There are precious few shows for kids that don’t have flaws. Many of them look beautiful, but at the expense of characterization and story. Others are wildly creative, but frenetic and shallow. Still others teach valuable morals, but come off as heavy-handed.
Hilda, an animated series on Netflix that I watched with my family, is the rare example that hits the trifecta. It’s gorgeous but has rich depths of story, imaginative yet grounded, and handles heavy themes deftly. It’s the kind of show I wish there was more of.
Cast of characters
Hilda is an 11-year-old girl who lives in a cabin in the woods with her mother and her loyal pet, Twig. She’s a free spirit, naturally suited to solitude, and loves the freedom of the wilderness. She delights in befriending the magical beings that live around them, from tiny elves (invisible to everyone except those who’ve filled out the paperwork) to giants as large and slow as mountains.
But when circumstances force them to move to the city of Trollberg, Hilda has to start over. She has to trade her idyllic existence for a mundane life of classrooms and chores, stop signs and supermarkets. She chafes against conformity and struggles to fit in, especially when it comes to other kids her ageโwhom, it seems, she finds harder to relate to than wild creatures.

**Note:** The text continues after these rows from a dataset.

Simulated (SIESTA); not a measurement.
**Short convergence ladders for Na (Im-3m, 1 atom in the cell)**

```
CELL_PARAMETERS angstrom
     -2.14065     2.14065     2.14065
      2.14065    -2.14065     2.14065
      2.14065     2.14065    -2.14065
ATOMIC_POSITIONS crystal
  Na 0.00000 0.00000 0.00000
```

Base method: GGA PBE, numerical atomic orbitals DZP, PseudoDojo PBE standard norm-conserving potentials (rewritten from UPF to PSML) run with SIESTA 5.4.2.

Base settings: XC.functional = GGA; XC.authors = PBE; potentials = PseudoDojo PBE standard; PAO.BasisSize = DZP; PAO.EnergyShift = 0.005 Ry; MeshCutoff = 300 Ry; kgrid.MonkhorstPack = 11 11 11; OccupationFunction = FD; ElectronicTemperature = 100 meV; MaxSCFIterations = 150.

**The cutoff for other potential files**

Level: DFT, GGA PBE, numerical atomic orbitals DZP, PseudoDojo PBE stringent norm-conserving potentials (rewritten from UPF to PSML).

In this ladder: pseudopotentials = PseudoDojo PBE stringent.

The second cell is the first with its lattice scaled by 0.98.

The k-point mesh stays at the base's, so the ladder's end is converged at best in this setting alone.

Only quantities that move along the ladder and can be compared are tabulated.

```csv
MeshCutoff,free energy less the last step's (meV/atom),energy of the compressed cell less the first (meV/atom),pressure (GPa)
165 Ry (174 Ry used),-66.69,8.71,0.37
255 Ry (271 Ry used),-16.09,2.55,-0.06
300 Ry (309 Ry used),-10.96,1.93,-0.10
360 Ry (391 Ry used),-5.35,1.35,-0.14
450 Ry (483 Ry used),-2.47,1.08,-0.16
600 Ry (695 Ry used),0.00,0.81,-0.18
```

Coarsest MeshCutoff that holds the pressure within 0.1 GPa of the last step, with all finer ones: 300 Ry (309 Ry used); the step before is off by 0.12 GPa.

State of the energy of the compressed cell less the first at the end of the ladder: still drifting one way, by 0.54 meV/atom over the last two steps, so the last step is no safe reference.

However, Hilda soon discovers that Trollberg isn’t as boring as she had assumed. Once she knows how to look for it, she discovers that the city is full of magic of its own. It’s the kind of place where the little old lady down the block might turn out to be a powerful witch, where the library has secret doorways into magical realms, where talking ravens control the weather and household spirits help out with the chores. Many of the beings that populate its cracks and crevices are drawn from Scandinavian mythology.
The ones who loom largest are are the trolls, who inhabit the mountains and caves around Trollberg. In the daylight they turn to stone, but at night they come to life. They’re huge, bestial, aggressive, and hostile to humans. Like a medieval town, Trollberg is encircled by walls to keep them out.
Hilda is a show about empathy
In season 2, the conflict between humans and trolls reaches a boiling point. For unknown reasons, the trolls are becoming more numerous and aggressive, as if something is drawing them toward the city. They even seem to be organizing, contradicting the widespread belief that they’re mindless brutes.
Erik Ahlberg, the vainglorious and arrogant head of the city’s Safety Patrol, promises the people that he’ll keep them safe if they just give him unchecked power and don’t ask too many questions. Hilda and her friends see through his lies, as few others do, and make it their mission to expose him. It’s a kid-friendly yet potent allegory for fascism, xenophobia, and how propaganda exploits fear of the other. My son grasped the message immediately, and it led to some fruitful conversations about similar things that have happened in real life.
This arc, but also the moral woven through the entire show, is a lesson about the importance of empathy. Hilda is eager where others are fearful, curious where others are suspicious. She always wants to befriend magical creatures, even when everyone else sees them as dangerous beasts or evil monsters. She’s the kind of girl who’ll face down a fire-breathing dragon or cheerfully dabble in necromancy to help out a friend. In season 2, she’s dead-set on proving that the trolls aren’t as bad as the Safety Patrol says they are.
And yet, Hilda is also one of the more realistic child protagonists in fiction. She’s brave and clever, but not necessarily smarter or more competent than the adults around her. Her insatiable curiosity, her stubbornness, and her courage verging on recklessness get her into trouble as often as they get her out of it. Many of the episodes are about a problem she inadvertently causes and has to set right.
My son is 6, and much like Hilda, he’s both unusually fearless for his age and loves animals and mythology. He fell in love with the show immediately. However, there are moments that might be too scary for most little kids. One episode in particular, about two rival clans of immortal Vikings who slaughter each other every night and rise again the next day, had some (bloodless) imagery of death and dismemberment. There are also moments of real adult fear where the characters’ peril is played realistically, not for comedy.
These cautions notwithstanding, I’d recommend it to anyone. More than any other show I know of, Hilda captures the magic and wonder of childhood. It has that blanket-fort-and-flashlight feeling of unbounded imagination, the sense that the world is bursting with mystery and possibility. It’s the places on the map marked “Here there be dragons,” except that they can be found just around the corner, rather than over a distant horizon.
Hilda is streaming on Netflix. There are two seasons, plus a movie-length episode, Hilda and the Mountain King, that wraps up season 2’s cliffhanger ending. A third and final season is in development.